With Emblems Collection, Accor adds a new brand to its already extensive portfolio to fill a gap in the market. But that’s not without raising a few questions.
Emblems Collection: a new luxury brand for Accor
Last week Accor announced the launch of a new brand: Emblems Collection. This is a luxury brand designed to bring together independent hotels in the luxury segment.
Emblems Collection will thus complete the strategy already successfully launched with MGallery, a brand that brings together independent hotels in the upper segment of charming hotels.
Accor is thus continuing to expand in the “soft brands” market, a niche that has the wind in its sails.
What is a “soft brand”?
For some time now, customers have been asking for more and more personality in the hotel business, and they are less and less content with chain hotels that are all carbon copies of each other.
It’s against this backdrop that the major hotel groups have developed “soft brands” which, as their name suggests, allow each hotel to have its own personality and style, imposing only criteria linked to the quality of its services.
Specifically speaking, if you’re in a Novotel, you know you’re in a Novotel without even having to look at the sign or logo. If you’re in an MGallery, you’ll have to look a little further to know that you’re in a chain.
Why one more brand at Accor?
With a portfolio of more than 40 brands, one wonders what point Accor had in adding yet another brand when its offering already seems rather confusing.

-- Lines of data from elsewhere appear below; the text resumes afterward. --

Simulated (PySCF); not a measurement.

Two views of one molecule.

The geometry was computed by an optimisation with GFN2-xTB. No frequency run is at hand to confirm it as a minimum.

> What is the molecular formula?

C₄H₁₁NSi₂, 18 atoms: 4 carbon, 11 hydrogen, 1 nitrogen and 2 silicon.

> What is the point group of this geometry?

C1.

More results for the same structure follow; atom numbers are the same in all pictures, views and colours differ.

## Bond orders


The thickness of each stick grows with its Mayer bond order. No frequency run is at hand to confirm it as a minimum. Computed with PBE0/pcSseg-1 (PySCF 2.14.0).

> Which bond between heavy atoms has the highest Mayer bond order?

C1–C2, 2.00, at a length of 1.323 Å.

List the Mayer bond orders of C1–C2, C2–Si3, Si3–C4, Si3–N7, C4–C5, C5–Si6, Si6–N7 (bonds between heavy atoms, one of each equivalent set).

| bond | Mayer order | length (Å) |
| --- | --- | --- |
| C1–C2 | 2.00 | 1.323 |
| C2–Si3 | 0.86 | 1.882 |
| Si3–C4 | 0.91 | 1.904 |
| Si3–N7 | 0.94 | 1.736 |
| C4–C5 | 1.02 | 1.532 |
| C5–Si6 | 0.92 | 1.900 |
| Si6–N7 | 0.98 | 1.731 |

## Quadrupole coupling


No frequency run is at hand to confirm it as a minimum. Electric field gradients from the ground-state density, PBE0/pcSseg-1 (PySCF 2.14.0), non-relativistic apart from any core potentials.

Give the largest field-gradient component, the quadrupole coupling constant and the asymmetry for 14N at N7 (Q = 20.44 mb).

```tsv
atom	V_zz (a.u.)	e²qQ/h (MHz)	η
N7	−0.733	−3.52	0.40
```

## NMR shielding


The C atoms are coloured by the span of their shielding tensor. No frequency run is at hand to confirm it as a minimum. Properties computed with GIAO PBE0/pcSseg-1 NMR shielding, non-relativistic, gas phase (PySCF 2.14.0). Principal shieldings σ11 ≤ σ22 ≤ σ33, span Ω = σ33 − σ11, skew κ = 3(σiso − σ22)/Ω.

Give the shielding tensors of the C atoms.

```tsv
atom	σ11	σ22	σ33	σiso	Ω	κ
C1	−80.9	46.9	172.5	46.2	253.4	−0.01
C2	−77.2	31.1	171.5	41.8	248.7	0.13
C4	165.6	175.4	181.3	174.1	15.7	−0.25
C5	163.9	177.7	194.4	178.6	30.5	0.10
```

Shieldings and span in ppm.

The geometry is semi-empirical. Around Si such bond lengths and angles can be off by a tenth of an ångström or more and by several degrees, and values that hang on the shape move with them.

The fact is, while the French hotel industry has a plethora of products on offer, it lacks a soft brand in the luxury segment. Accor had some in the premium segment (MGallery), had some luxury hotels (Sofitel, Raffles…), but lacked a luxury “soft brand”.
There’s also a second reason for this: despite its international expansion, Accor still has a strong backbone in Europe, a region where compared to the rest of the world there are many independent hotels, including in the luxury segment.
By neglecting soft brands in the luxury market, Accor has left the door open to its competitors in its own “domestic” market, which is unfortunate when you consider that in Asia and the United States, Marriott, Hyatt and others are pummeling it in this particular segment.
Indeed, Accor has been slow to position itself in this sector, which is so popular with luxury hotel travelers. Mariott has The Luxury Collection (created in 1906!), Hilton XLR… but at least the French hotelier has made its move before IHG, which has announced a project in this direction but has not yet put anything concrete in place.
What does the future hold for Emblems collection?
Launching a new brand is never easy, especially in an already crowded landscape, even if demand is growing.
By playing the soft brand card, Accor has made the right choice, not only because it meets a real demand, but also because it avoids one of its long-standing problems: not knowing how to do luxury. Sofitel, like many Accor brands, is too irregular…something that is annoying in the mid-range and unforgivable in luxury. Raffles is an acquisition, which proves that, organically, Accor is not at ease in this sector. So welcoming proven independents is a good initiative.
Then there’s the recurring question of the legibility of Accor’s brand portfolio:
– 40 brands is a lot, if not too much.
– Marriott has 30 brands but for 7000 hotels: 40 brands for 30 makes for a sometimes weak offer per brand.
– All the more so since Emblems Collection will itself be divided into 3 sub-brands: Heritage, Retreat and Signature. Did you say confusing?
It remains to be seen how quickly new hoteliers will join. To date, only one hotel has joined the Emblems Collection, the Guiyang Art Centre Hotel in China. Not much for a launch, especially when the ambition is to reconquer the luxury market….in Europe.
Accor aims to increase its footprint in the luxury market, particularly in Europe where the landscape is less dominated by chains than elsewhere, by bringing together independent luxury hotels under the Emblems Collection brand.
A well thought-out initiative, but it makes Accor’s offer even harder to read.